Finally, the total time $T$ spent inside the earth is $T=2t_1=2\arcsin \left ({\sqrt{\frac {3}{7}}} \right )\cdot \sqrt{\frac {R}{g}} \approx 1.427 \sqrt{\frac {R}{g}}$

Thus $\color{#D61F06}{\large{\boxed{\alpha=1.427}}}$

I can’t type out all details as I’m short on time.

Take the center of the planet to be the origin and take the y-axis along the tunnel. We are told to assume Earth is a uniform sphere; By the famous shell theorem, the effective mass at a height $y$ is $M_{eff} = M\big( \frac{y}{R}\big)^3$ and so Newton’s law of gravity becomes $ma = -\big( \frac{GMm}{R^2}\big)\big( \frac{y}{R}\big)$ but we recognize $\frac{GM}{R^2}$ as the surface gravity $g$ , therefore we get:

$a=\ddot y= \frac{d^2y}{dt^2}=-\frac{g}{R}y$

This is the differential equation of simple harmonic motion with frequency $\sqrt{\frac{g}{R}}$ . So the general solution is $y=C_1\sin(\sqrt{\frac{g}{R}}t+C_2)$ . If we then incorporate the initial conditions $y(0)=R$ , and, $\dot y(0)=\frac{-2}{\sqrt{3}}\sqrt{gR}$ then we get:

$y=-\sqrt{\frac{7}{3}}R\sin(\frac{g}{R}t-\arcsin(\sqrt{\frac{3}{7}})$ )

The answer then comes by finding the smallest $t$ for which $y=-R$ .

It should be noted that this simple harmonic equation for y only applies when inside the Earth. Once beyond the surface, the equation of motion changes. Nonetheless the answer is $\alpha = 2\arcsin\sqrt{\frac{3}{7}}$

At height 2R above the surface, the potential energy per mass is $-MG/3R$ . At the surface, the potential energy per mass is $-MG/R$ . Because the acceleration at the surface is $g=MG/R^2$ , we know that the potential difference is $ΔV=\frac{2}{3}gR$ so that the velocity at the surface is $v_s=\sqrt{\frac{4gR}{3}}$ At distance $x<R$ from the center, the acceleration is $a=xg/R$ (see below), so that free fall when x<R is (a small portion of) a harmonic oscillation with angular velocity $ω=\sqrt{g/R}$ .

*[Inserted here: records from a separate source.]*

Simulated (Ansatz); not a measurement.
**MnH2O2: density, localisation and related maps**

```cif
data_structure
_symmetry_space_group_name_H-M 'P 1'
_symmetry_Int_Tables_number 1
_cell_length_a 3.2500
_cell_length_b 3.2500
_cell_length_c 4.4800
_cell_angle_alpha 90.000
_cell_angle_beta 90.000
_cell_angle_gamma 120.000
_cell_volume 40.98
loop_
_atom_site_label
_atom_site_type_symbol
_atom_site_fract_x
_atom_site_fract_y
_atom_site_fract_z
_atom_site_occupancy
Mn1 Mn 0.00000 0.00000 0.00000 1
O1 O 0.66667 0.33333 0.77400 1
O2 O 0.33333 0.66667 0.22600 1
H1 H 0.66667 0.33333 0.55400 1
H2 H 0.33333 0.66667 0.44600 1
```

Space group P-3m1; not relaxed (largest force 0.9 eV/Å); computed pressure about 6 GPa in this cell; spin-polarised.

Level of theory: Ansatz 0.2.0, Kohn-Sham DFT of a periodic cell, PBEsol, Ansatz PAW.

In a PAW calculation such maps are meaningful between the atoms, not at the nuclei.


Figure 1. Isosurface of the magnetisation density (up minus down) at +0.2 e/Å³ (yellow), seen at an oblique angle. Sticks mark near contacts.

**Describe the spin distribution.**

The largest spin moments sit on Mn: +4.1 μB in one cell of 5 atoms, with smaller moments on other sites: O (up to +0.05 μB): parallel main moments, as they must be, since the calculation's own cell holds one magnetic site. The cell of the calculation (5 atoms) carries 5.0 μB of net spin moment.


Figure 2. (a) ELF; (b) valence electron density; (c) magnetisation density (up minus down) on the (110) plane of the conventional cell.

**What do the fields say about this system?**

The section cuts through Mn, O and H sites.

If the motion inside the earth is described by $x(t)= A \sin ωt$ then the velocity is given by $v(t) = ωA \cos ωt$

At $x = R = A \sin φ$ we have $v = v_s  = ωA \cos φ$ and it follows that

$\tan φ = Rω/v_s$

so that $φ = \arctan( Rω/v_s) =  \arctan \sqrt{\frac{3}{4}} =   \arctan( \frac {1}{2}\sqrt{3})$

The time spent inside the earth is from -φ/ω to φ/ω, so

$Δt= 2φ/ω= 2φ\sqrt{R/g}$

Since $ω$ is in radians per second, we need to express $φ$ in radians to find the answer in seconds. The requested answer is $α = 2 \arctan \frac{1}{2}\sqrt{3} = \boxed {1.427}$

To give an idea: suppose $R =6.4 \cdot 10^6m$ and $g =10ms^{-2}$ , then $\sqrt{R/g}=800 s$ and $Δt=114$ seconds.

Here follows the derivation of the fact that the acceleration is $a=xg/R$ , assuming uniform mass distribution. Two well-known facts are that

• inside a uniform spherical shell there is no net gravitation due to the mass of the shell
• and outside a spherical symmetric mass distribution the gravitation is just as if all mass was concentrated in the center. So when using just the mass of the earth that is closer to the earths centre than the astronaut, and do as if that's concentrated in the eaths centre, we get the right force. The mass of a sphere of radius $x$ is $M=\frac{4}{3}πx^3ρ$ , and the acceleration is $a=\frac{MG}{x^2}=\frac{4}{3}πρGx$ ; Since $\frac{4}{3}πρGR=g$ we have $a=xg/R$ .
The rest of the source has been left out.